Selenium Review Scraping

mfhilmi · May 8, 2020, 3:34pm

Hi,

Based on the Selenium_Yelp_Review_Scraping, I am trying to scrap Tripadvisor review. Find Elements did append 1 row. But nothing appended beyond that.

Any advice? Thank you.

Regards - Faiz

Selenium_Review_Scraping.knwf (667.9 KB)

qqilihq · May 8, 2020, 5:34pm

Hi Faiz,

the current CSS selector will only extract the first row, b/c it is too specific:

:nth-child(3) > .location-review-review-list-parts-SingleReview__mainCol--1hApa > .location-review-review-list-parts-ExpandableReview__containerStyles--1G0AE > ._2f_ruteS > .cPQsENeY > .location-review-review-list-parts-ExpandableReview__reviewText--gOmRC > span

The automatically generated CSS selectors are built in such a way that they match the item which you click in the browser, but nothing else.

To make it work for all entries, you will have to modify it in a way to be more generic. The site’s class/ids attributes are not very “scraping friendly” – e.g. for location-review-review-list-parts-ExpandableReview__reviewText--gOmRC, the last part gOmRC will probably change every now and then, so you shouldn’t rely on this.

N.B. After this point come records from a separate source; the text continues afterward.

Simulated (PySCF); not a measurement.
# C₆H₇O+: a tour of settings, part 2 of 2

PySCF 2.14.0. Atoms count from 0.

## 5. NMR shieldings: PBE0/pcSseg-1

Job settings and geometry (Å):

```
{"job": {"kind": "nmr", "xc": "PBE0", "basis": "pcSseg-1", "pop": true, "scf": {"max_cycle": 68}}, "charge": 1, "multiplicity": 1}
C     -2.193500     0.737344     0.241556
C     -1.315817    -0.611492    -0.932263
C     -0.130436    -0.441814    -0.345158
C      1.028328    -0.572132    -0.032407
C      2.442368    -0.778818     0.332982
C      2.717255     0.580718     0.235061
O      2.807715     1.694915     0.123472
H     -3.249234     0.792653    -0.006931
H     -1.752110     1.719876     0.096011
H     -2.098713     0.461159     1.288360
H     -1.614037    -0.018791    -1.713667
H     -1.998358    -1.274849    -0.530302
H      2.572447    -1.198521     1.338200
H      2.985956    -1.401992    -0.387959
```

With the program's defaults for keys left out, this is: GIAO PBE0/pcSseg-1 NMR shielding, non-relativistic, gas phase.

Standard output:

Looking at the DOM, there are some other “anchor points” which you can leverage:

I would suggest to extract the ancestor <div> with the attribute data-reviewid="XXXXXXXXXXXX" (note that the attribute value has some unique ID, but this doesn’t matter, we will jsut check whether the attribute is there, which should thus be more “robust” to changes) and work “downwards” from there. You can do this using div[data-reviewid] (which reads “a div with an attribute data-reviewid”), and from there on you can get straight to the <q> element div[data-reviewid] q.

For the given example, I get five results.

Does this help?

– Philipp

qqilihq · May 13, 2020, 2:17pm

@mfhilmi Any feedback? Did it work?

system · April 21, 2023, 9:38pm

This topic was automatically closed 90 days after the last reply. New replies are no longer allowed.